In front of one of the most expansive paintings in the world: “Bal du moulin de la Galette (1876)” by Pierre-Auguste Renoir
Who else could come up with the idea of transforming a mechanical railway station into one of the finest galleries in the world, aside from the art-loving Parisians? My travelling company grumbled on visiting another museum, but Musée d’Orsay is definitely a must-visit destination along with the Louvre. While my camera had been taken away, I happily browsed the collection of impressionist and post-impressionist paintings from 1848 to 1915 by painters such as Monet, Manet, Renoir, Degas, Cézanne, Millet, Moreau and many more. Unfortunately I was denied access to the chamber that kept Van Gogh due to reconstruction… 😦
Below are some of the masterpieces that made my visit to the Orsay unforgettable.

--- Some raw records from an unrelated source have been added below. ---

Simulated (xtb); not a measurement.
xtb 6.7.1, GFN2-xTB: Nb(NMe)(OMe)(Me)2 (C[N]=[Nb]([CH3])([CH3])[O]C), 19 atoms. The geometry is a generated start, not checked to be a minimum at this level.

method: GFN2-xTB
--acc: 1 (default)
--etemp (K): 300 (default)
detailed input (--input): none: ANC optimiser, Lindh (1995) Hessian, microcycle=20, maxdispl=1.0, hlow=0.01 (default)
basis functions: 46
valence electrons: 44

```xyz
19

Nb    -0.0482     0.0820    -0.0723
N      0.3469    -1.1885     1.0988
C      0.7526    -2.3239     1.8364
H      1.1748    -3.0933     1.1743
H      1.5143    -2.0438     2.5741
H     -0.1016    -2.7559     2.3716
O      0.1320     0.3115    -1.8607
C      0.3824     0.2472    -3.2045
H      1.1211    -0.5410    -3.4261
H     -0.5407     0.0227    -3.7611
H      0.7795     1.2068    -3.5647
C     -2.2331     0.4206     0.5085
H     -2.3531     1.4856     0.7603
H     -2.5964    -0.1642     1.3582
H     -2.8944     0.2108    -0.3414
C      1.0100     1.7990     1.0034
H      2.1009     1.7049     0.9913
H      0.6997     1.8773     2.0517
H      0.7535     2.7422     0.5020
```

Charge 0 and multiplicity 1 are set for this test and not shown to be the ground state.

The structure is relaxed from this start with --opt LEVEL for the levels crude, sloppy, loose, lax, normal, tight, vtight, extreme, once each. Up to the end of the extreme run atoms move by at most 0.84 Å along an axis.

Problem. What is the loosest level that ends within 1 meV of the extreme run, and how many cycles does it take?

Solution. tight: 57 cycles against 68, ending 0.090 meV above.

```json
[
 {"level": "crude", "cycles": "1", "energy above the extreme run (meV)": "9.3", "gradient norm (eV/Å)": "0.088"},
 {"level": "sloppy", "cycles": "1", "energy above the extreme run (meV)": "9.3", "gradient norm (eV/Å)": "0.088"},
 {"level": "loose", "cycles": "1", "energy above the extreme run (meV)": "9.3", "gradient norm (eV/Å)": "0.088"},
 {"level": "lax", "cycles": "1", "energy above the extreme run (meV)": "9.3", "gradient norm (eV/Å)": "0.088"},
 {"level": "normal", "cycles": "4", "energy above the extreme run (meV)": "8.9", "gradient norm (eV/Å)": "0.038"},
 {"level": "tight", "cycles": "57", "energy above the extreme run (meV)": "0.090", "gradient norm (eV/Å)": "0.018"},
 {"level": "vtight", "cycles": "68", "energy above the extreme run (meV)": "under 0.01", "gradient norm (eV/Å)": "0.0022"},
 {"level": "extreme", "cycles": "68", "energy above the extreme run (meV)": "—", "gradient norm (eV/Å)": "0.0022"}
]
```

I was delighted to see the real “The Fifer (1866)” by Manet, the famous painting I used to see from my classical music set. I was just amazed by the artist’s ability to depict the simple subject with such vitality, vivacity and vividness.
In the art history of almost every part in the world, there have been always a name of notable painter who focused on the simple and humble life of peasantry. “The Angelus (1857-59)” by Jean-François Millet awakened the piety that I have forgotten for a while.
“Birth of Venus(1863)” by Alexandre Cabanel. The mythical depictions of Venus are always pregnant with sensuous romance.
“Dance in the City (1883)” by Renoir. I don’t know why this painting captured my heart, other than the purity of the moment depicted here. The man’s face is hidden , so the viewer could only glimpse the shy but happy feelings of the lady who softly leaned her blushed cheek on his shoulder.